The mismatch between the two parts makes it difficult to predict Greek reactions or to conceptualize how for Europe would react under similar circumstances. Asymmetry, small-large/highly developed-not so developed, etc. is also reflected in a set of well arranged, well planned European societies both socially and economically and a poorly arranged and mismanaged Greece, stumbling along with a destroyed economy. One thing is sure Greece has demonstrated courage. One thing is still unsure: can Greece reorganize the State? I believe it can! Even so predicting outcomes for Greece, for Europe………….

What should the winner of the Greek elections [25th January, 2015] try to negotiate, I ask myself in a thought experiment? Why not return Greece to democracy and say goodbye to the troika. Why not a trimmed haircut to that what Greece owes except to those countries who came to its help, well into the crisis e.g. Spain? Why not pay back time of wartime reparations? That should solve the Greek debt crisis. It could be the spark plug of development. It would impact the current uncertainties, elevate the low and falling GNP, reduce higher than high youth unemployment and keep brain power in Greece. Why not a fund for youth development, education, research and why not also for public health? Investing in Schools of Public health can bring rich rewards. OK you members of the HC push more.

If we dwell on the equation say of colonialism or modernism we will find that there is an imbalance or a not equals sign and many sighs between gains and losses. Colonialism took more away that what it gave, but the field was large. Schools of public health throughout Europe helped to bring balance.

If Greece falls apart and fails to give unto Caesar what it owes, Caesar still owes Greece much more. Banking system estimates are what they are. Meanwhile where is public health?

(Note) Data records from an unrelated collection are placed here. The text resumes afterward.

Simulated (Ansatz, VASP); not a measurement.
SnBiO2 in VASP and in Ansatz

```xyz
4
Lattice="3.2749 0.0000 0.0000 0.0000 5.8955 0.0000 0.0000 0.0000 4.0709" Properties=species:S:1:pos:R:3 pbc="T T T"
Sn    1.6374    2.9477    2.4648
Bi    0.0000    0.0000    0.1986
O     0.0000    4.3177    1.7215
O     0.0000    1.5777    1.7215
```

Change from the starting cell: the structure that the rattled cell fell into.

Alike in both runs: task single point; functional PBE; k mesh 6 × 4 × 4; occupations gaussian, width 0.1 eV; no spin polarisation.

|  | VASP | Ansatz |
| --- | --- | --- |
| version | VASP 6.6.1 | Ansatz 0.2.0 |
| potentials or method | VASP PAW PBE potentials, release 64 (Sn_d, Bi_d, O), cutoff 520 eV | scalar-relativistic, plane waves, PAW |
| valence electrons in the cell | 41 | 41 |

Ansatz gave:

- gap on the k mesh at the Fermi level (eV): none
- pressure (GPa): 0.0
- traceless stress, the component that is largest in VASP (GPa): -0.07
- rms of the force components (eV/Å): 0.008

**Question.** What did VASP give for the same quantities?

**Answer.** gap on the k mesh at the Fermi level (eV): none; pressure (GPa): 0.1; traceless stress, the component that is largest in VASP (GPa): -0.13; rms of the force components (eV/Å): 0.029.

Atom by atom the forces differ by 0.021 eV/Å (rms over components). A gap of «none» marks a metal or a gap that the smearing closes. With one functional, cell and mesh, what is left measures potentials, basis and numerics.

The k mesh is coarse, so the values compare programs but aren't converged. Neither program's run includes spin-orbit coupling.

Europe would obviously prefer to deal with the present crowd and powers that be in Greece. Should they win out in the elections they will ask far less than what the left will ask for, if it makes it to power? Have they already signed away more? The left scares the drachma or is it the euro out of Europe. It is saying what it will do, but can it? Alexander the Great conquered much larger armies by not following the rules expected of him by the PERSIAN field commanders. Alexis may do the same or he may do the opposite. After all, it is not easy to beat City Hall! As I wish you well in 2015 my start of the year questions are what of Europe without Greece? What of Europe without the Balkans? What of Greece without Europe? It is difficult for me to envisage a Europe without Greece. Will the cradle rock? Will the baby fall? Hope springs as eternal as birth….hooray for the EU and the Zone of Euro.